Velluti’s Content •
One of Sydney’s oldest and most-loved greengrocers has been saved from closure by a providore who supplies fruit and vegetables to Matt Moran and Neil Perry.
Frank Bonfante (right) with his wife Mary Rose Bonfante (2nd from right) and their daughter Cristina Zandes (3rd from right) who still works at Frank’s Fruit Market with its new owners John Velluti (left) and his wife Bree Velluti (2nd from left) in Haberfield.Photo: Kate Geraghty
John Velluti and his wife, Bree, took the keys to Frank’s Fruit Market in Haberfield on Monday. The Ramsay Street institution has provided shoppers with zucchini flowers and heirloom tomatoes since 1974 – the same year Mr Velluti was born.
“The Velluti family has been a godsend,” said Mary Bonfante, who operated the humble store with her Sicilian-born husband, Frank, for more than 40 years. “We were just about to close the doors and walk away because we couldn’t find a buyer. That would have killed us.”
Frank and Mary Bonfante (right) on deck at the fruit shop in 2000. Photo: Sahlan Hayes
Frank’s Fruit Market in 2014. Photo: Steven Siewert
One of John and Bree Velluti’s close friends suggested the Five Dock couple should think about buying Frank’s when it went on the market in May. Mr Bonfante, 68, was retiring due to chronic injury caused by an accident five years ago when a forklift crushed his foot at Flemington Markets.
“We weren’t really looking to buy a fruit shop, to be honest,” Mr Velluti said. “I’m in the business of supplying chefs with fresh produce. However, when I visited the store I realised Frank’s is not too different from what I was already doing – it’s just that the customers don’t wear white aprons.”
Mr Bonfante said the shop was in good hands. “They [John and Bree] are exactly the new owners we were looking for,” he said.
The Frank’s site has been a fruit shop since 1925, navigating recessions and the rise of supermarkets. When the Bonfantes took over in the ’70s, Sydney was introduced to a cornucopia of specialty Italian produce now common in most restaurants and home kitchens – globe artichokes, cime di rapa, radicchio and more tomato varieties than you can shake a grissini at.

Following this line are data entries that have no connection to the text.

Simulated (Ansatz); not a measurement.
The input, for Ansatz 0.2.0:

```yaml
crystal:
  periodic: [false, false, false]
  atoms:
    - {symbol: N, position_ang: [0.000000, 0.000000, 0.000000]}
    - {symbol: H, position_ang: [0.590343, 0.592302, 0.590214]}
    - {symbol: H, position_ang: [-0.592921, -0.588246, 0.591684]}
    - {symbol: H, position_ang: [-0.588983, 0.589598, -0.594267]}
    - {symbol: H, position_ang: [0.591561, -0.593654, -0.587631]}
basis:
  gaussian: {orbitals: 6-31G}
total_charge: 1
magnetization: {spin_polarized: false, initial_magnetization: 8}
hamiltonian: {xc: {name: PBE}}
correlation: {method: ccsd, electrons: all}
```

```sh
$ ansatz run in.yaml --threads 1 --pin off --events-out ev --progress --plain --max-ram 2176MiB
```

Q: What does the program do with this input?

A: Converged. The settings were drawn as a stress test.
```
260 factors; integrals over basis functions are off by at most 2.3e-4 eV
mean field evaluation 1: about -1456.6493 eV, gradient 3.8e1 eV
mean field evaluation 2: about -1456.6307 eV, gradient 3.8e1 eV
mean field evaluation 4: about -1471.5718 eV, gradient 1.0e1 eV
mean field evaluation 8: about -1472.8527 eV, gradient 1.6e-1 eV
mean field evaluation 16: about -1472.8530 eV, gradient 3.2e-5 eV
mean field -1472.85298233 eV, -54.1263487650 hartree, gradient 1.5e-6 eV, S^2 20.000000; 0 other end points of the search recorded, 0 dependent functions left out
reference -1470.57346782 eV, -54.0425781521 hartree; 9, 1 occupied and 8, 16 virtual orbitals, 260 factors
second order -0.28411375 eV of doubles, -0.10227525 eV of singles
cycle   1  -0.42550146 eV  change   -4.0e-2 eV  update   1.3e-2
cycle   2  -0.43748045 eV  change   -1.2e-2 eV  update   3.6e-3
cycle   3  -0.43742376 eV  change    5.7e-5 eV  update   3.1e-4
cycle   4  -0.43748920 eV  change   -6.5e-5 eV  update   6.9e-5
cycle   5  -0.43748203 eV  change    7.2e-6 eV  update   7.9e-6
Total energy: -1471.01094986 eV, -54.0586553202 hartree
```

“They were real pioneers,” Mr Velluti said. “I used to ring Frank and say ‘mate, I have a chef who wants a hard-to-find vegetable,’ and he would always be able to help me out. And Mary deserves a lot of recognition for teaching customers how to use all the different produce Frank would bring back from the markets.”
The Bonfante family was thanked by Summer Hill MP Jo Haylen in NSW Parliament on Monday for supporting the Haberfield community and “providing customers with the best produce Sydney has to offer” for 45 years.
“When news broke that Mary and Frank were retiring and closing their shop, my office was flooded with emails and calls from local, loyal customers,” Ms Haylen said. “There is so much love and respect for them.”
Frank and Mary Bonfante’s daughter, Cristina Zandes, will continue to work at Frank’s and Mr Velluti plans to run the store business as usual.
“We might introduce a couple of new ideas to bring the shop into the 21st century, but the current formula certainly ain’t broke,” he said.
A thank you sign is surrounded by photos on the wall of Frank’s.Photo: Kate Geraghty
Frank’s will also act as headquarters for Seed Harvest Spoon, a not-for-profit organisation co-founded by Mrs Velluti which coordinates garden programs and teaches children about food provenance.
How the Haberfield community will respond to Frank’s new owners is unknown, but early signs are good.
“I was at the hairdresser yesterday and John received two thumbs up all-round,” Mrs Bonfante said. “Everyone agreed that he’s nice – he smiles. That’s important.”